The 55 opening days of deer seasons past all run together in my mind now, but the memory of my first buck back in the fall of 1957, on that year’s first day of the season, is still fresh in my mind. I was hunting that day with my father-inlaw, the late Clayton Outhouse, and two friends, and after seeing no deer at an early morning spot, we went to a heavily wooded area that dropped down to a swamp, in an area where Clayton had got a 6-point buck the previous fall. We split up, going in different directions, and I ended up standing on a huge boulder, down in the edge of the swamp. As I waited, I thought of the first big buck I had missed several times, on a hill overlooking the old race track here in the Hamlet of Carmel. My Grandfather, Rob Barrett, had taken me, and had placed me on a hillside stand looking down into the racetrack swamp. It was an afternoon hunt, and as the sun went down and light started to fade, I spotted movement in the thick rushes of the edge of the swamp and a magnificent buck with a huge rack emerged about 60 yards below me. Suddenly I had my first case of buck fever, as I raised the old 16-gauge double-barrel shotgun that my older stepbrother, Delysle Smith, and my father had used before me for hunting rabbits.

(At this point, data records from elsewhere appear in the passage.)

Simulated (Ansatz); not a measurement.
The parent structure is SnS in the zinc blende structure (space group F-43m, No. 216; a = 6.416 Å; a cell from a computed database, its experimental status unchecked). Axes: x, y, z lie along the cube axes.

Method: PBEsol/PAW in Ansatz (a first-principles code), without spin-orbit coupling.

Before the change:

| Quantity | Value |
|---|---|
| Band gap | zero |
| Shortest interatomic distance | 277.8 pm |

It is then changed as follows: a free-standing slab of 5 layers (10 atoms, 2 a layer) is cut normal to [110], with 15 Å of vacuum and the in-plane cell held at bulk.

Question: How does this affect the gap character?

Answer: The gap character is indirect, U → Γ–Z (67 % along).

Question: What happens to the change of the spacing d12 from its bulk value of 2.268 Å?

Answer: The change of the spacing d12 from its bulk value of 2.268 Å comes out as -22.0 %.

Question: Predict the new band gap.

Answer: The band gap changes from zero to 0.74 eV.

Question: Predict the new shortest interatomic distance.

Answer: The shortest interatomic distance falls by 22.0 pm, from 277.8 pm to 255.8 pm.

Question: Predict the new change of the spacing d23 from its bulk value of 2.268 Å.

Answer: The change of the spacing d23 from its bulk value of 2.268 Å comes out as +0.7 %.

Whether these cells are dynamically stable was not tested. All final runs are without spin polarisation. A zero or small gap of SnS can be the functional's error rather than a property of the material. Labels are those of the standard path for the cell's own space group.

The old paper-clad slugs I was using might have been older than I was, as I pulled the trigger twice after leveling the front bead sight on the chest of the huge deer. The gun roared twice, the deer stood still, looking all around. I reloaded and fired two more slugs; still the deer did not move. I reloaded two more slugs, fired one, pulled the trigger again and there was only a loud click, and at this point the buck was off and running full speed up the hill and out of sight. My Grandfather eased up the hill to me, asked what I was shooting at. I told him it was a big buck and pointed to the spot where it came out and I shot at it—5 times, one dud. He said, “Lenny, you should have killed that deer!” These were the moments I was thinking about a couple of years later, standing on that big boulder, when a shot rang out from the distance out in the swamp. A minute or so later a big deer came out of the swamp at a quick pace. I had just bought a new pump, 12-gauge shotgun, but hadn’t even had a chance to shoot a few slugs in practice.

A tree had grown up through a crevice in the boulder I was standing on, and I leaned the barrel against the tree, lining up the sights on the deer as it stopped by the edge of a running brook, looking up the hill ahead of him. This time, when I pulled the trigger and the gun roared, the buck fell face-first into the brook. I had harvested my first deer, a nine-pointer, with a huge rack, and the only deer head I ever had mounted, a 50-hard-earneddollar investment at the time. It took the four of us forever to drag the buck up to our cars, and I took it to the Grand Union in Pawling where I worked at the time and we slid it down the conveyor belt and weighed I on a meat scale: 187 pounds dressed. At this late point in my life, that was the best buck I ever harvested, and the mounted head still hangs over the fireplace here.

Mama and I were living on Fowler Avenue here in Carmel at the time, and we hung the buck in a willow tree out in the front yard. A reporter from the old Reporter Dispatch came to our house, had Mama climb up on a ladder with cookbook and a carving knife in hand and the reporter snapped a picture that appeared in that week’s edition. The cost of mounting the head was a little less than I was making at the time, but looking back, although it was painful on our budget with Mama turning out kids like machine gun bullets, it was a wise investment. After all of these years, I have yet to get a better buck, though I have many less significant racks of horns hanging on the walls here, including son Carl’s first buck, a fivepointer taken Thanksgiving Day way back when, on a trip with all 3 sons, that made Mama’s day when we pulled in the driveway here, with smells of baking turkey in the air and a nice buck in the back of the pick-up.

That was many, many moons ago, but hopefully when this edition hits the newsstands, I’ll have a buck, maybe a doe or two. I have a wallet full of deer tags that will keep me on the deer stand trough December’s muzzle-loading season. Mama has a career cooking venison dishes as long as her deer-hunting venison provider, and we’re a tag team when it comes to grinding deer, grinding it with pork meat and making breakfast and Italian sausage.

I gave my oldest friend, Mike Mc- Bride, 5 rolls of venison breakfast sausage to enjoy for breakfast at their camp in Hancock, NY, before heading out on the mountain deer hunting this weekend. To all those who follow this trail of the “Putnam Sportsman” each week: Have a Happy Thanksgiving, with Family and Friends!